Verba: The most important way is that the Library is a major resource for teaching and research. The Library has always been described as the laboratory for the humanities and social sciences, and the libraries are very important for natural scientists as well, informing them about research that has been done.

On the teaching side, everyone knows that graduate teaching depends on a very rich and complicated research collection. It used to be thought that undergraduate teaching depended on a much more limited set of information. When I came here as a freshman in 1949, Lamont had just opened and was the first stand-alone undergraduate library in the country. The philosophy behind Lamont was that it would contain the basic readings that undergraduates needed for their instruction, while graduate students and faculty would use the in-depth research collection in Widener. Over the years we've changed the notion of what these libraries are. It turns out that half the users of Widener are undergraduates. This has to do with the specialization of knowledge and the fact that we no longer believe there is a canon in each field.

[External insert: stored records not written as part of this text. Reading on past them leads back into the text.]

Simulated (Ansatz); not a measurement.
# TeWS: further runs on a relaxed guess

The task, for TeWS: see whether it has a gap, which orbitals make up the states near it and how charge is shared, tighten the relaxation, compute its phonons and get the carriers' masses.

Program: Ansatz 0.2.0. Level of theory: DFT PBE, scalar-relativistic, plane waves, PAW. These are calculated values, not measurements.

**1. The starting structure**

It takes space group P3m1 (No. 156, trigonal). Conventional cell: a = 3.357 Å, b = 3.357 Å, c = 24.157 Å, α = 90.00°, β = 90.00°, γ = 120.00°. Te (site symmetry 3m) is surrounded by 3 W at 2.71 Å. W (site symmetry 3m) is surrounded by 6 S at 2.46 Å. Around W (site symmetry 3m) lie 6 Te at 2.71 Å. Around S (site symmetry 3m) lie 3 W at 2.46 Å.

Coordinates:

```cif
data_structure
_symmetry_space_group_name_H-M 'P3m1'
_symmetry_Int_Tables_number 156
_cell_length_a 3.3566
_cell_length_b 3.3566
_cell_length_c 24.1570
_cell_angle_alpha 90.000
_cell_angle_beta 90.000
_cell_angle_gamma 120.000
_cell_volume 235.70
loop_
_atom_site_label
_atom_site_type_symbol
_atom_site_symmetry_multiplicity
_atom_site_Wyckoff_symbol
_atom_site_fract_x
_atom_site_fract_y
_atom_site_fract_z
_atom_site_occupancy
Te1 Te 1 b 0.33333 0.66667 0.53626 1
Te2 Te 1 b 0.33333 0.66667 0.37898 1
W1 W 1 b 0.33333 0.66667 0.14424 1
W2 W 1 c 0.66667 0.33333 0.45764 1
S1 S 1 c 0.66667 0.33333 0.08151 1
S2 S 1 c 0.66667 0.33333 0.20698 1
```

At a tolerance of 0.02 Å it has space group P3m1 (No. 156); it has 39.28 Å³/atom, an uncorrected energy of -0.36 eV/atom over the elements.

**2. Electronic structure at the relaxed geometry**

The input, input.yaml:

The University Library also increases the quality of Harvard by attracting top faculty and students. I would argue that the University's two great resources are the quality of the people and the quality of the books. And one of the reasons we have such outstanding people is that we have such outstanding books. That is, if there's any single thing that draws new faculty to Harvard, certainly in the humanities and in much of the social sciences, it's the Library. And once you bring in world-class faculty, you bring in world-class graduate students, and you create the kind of institution that brings in the best undergraduates.

Gazette: If someone handed you $10 million tomorrow to spend on Harvard's libraries, how would you spend it?

Verba: That's a hard one to answer because we have a number of basic needs that have to be met, and money is limited. So if you gave me $10 million, I would say to myself, here are my priorities, and I would realize that I'd have to ask you for another $70-$80 million.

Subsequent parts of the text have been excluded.